This was somewhat inspired by a recent article posted on A-M.
I think this author's basic answer is mostly right (a "No"), but I think there are some other issues here at play. One of course (which he may allude to but doesn't right out say) is how strength is a function of at least 3 factors: including muscular cross-sectional area, innervation, and leverage. I dont feel the need to go into detail there.
Another thing that I think may not be so straightforward is the measure of strength increases. What I mean is, lets say you double the size of your fast-twich muscle fibers. To me, there is no way that this does not mean a doubling of strength. But we don't see that happen. But at the same time, someone with very, very little muscle still has the ability to move objects of certain size, usually due to leverage and maybe some other factors. So what I think may be going on here is that everyone has a certain degree of "inherent strength" dependent on their size (bone density, amount of fluid in the surrounding area), and *maybe* fat and water retention (I think that's more relevant to the changing nature of leverage rather than the "inherent strength" I'm talking about here). Bottom line, perhaps in order to measure true strength increases we first have to subtract from the weight being lifted the inherent strength value. Ex:
A person with an arm cross-sectional area of A can do BB curls with 125lb for 6 reps vs. that same someone, let's say, with 2xA arm cross-sectional area, doing 165lb BB curls for 6 reps.

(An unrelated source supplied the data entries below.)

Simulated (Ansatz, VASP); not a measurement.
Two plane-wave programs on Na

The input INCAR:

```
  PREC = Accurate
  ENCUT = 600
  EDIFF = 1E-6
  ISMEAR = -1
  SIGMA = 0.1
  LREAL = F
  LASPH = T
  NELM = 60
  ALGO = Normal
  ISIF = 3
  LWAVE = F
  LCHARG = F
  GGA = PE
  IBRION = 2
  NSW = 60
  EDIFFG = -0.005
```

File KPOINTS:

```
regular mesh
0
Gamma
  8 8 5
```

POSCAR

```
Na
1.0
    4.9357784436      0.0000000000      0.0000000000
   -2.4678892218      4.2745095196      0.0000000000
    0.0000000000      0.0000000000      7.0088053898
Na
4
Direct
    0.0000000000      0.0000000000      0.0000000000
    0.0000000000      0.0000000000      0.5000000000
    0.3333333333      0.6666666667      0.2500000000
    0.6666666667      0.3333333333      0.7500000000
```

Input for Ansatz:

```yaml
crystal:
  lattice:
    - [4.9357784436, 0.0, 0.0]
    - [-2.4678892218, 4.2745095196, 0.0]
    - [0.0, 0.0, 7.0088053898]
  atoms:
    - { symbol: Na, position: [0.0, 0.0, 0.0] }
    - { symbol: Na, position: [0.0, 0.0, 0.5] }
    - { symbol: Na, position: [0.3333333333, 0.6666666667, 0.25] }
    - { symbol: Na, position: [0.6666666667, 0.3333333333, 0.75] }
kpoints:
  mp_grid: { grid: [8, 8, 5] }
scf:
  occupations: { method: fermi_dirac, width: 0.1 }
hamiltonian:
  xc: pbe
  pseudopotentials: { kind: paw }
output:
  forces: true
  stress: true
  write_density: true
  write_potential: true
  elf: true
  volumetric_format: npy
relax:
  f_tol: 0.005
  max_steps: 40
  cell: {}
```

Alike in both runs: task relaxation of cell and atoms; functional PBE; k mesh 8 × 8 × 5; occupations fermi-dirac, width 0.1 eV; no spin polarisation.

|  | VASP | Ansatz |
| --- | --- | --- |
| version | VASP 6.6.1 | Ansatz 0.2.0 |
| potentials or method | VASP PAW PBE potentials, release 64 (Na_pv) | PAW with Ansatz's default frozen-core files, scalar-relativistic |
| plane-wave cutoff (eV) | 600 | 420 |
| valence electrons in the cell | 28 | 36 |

The math one may be inclined to do is:
32% increase in strength correlated to a 100% increase of the arm's muscle cross-sectional area. But perhaps the math should really be something like:
inherent strength taking into account starting muscle mass, bone length, bone density, mass of surrounding tissue = 85lb
100% increase in strength correlated to a 100% increase of the arm's muscle cross-sectional area.
This is just a B.S. example to illustrate my point. But even if the inherent strength was more like 75lb, the result would be a 80% increase in strength which is much closer than a 32% increase.
This is just a thought I've had in the past. What do you guys think?